Arizona's 'fake electors' case faces first roadblock

Democratic Attorney General Kris Mayes' "fake electors" prosecution faces a legal hurdle: A law that Republican state legislators amended two years ago with the specific goal of shutting it down. 

We know that, because that's what the two Republican leaders of the Legislature said in a 23-page "friend of the court" brief filed in late July.

"The Legislature was keenly cognizant of the burgeoning threat posed by politically motivated prosecutions," according to Senate President Warren Petersen and House Speaker Ben Toma. 

"The indictment in this case presents precisely the concerns that animated the 2022 amendments."

The law was updated just 18 months after Trump allies tried to overturn election results in several states, including Arizona.  

The "politically motivated prosecutions" were being brought at the time by the U.S. Department of Justice against the Jan. 6 rioters. 

While not mentioned in the brief, the fake electors in Arizona were also a potential target for prosecutors. 

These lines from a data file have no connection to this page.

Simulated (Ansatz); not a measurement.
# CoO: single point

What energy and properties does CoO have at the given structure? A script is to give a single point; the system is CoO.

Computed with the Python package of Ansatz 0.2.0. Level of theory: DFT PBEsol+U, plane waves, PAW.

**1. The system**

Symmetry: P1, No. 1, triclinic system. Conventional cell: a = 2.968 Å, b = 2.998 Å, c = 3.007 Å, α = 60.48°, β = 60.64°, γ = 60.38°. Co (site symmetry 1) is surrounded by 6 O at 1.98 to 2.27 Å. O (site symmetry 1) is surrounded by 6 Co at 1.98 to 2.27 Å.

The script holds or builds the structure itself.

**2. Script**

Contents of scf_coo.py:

The statute - a so-called anti-SLAPP law - is designed to stifle politically motivated prosecutions of free speech. 

The Arizona law is being tested for the first time in the high-stakes fake electors case.

Maricopa County Superior Court Judge Bruce Cohen wrestled with attorneys' hypotheticals involving the anti-SLAPP law during 13 hours of courtroom arguments last week on two defense motions to dismiss the case.

The questions often turned on whether the law would allow guilty people to go free if the alleged criminal acts were protected as political speech.

"The relief potentially granted is extraordinary," Cohen told one defense attorney. 

"The goal is not to allow guilty people to be free. It's to prioritize the Constitution for all over the impact on one."